Päivi Niemi-Laine says that the Government should abandon its unilateral decision to reform the Working Hours Act. The proposal was presented before the trilateral working group, and all labour market organisations agreed that the proposal was not feasible.
- All labour market parties have voiced their dissent towards the proposal, Niemi-Laine says. Both trade union confederations and the employers' federation expressed their doubts in respect of the proposal.
Nonetheless, the Ministry of Economic Affairs and Employment decided to forge ahead with the drafting of a proposal, even though it is formed on a basis that has been widely criticised.
The Trade Union for the Public and Welfare Sectors JHL do not accept that employees should be the ones who should have to pay the price of the planned flexibility in working hours.
JHL is especially worried about the plans to allow longer working hours during period and nighttime work. Irregular work and especially working in shifts would exhaust employees even more than it does already.

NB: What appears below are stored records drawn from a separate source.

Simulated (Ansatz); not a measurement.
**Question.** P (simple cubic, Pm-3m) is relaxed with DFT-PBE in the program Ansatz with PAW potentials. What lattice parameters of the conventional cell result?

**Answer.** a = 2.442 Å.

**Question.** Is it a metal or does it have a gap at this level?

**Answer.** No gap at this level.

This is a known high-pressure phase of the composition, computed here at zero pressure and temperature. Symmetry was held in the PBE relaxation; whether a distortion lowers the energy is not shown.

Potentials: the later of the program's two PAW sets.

A major worry for JHL President Päivi Niemi-Laine is that there is no sensible proposal on how to implement the control of working hours in a reasonable way.
- It is possible to extend local company level bargaining if the control of working hours is increased and employees organisations are allowed the right to class action suits. But, these are not included in the Ministry proposal.
Another major disappointment is that the Ministry proposal for flexible working hours ignores those with temporary jobs, Niemi-Laine says.
- The proposal of the Ministry does nothing to diminish the insecurity that many young people already feel in working life. One glaring example is that it will be even more difficult to start and raise a family while income insecurity remains such a paramount concern.
The proposal of Ministry of Economic Affairs and Employment for the new Working Hours Act has now been presented and the Government will put a draft bill before Parliament later this year.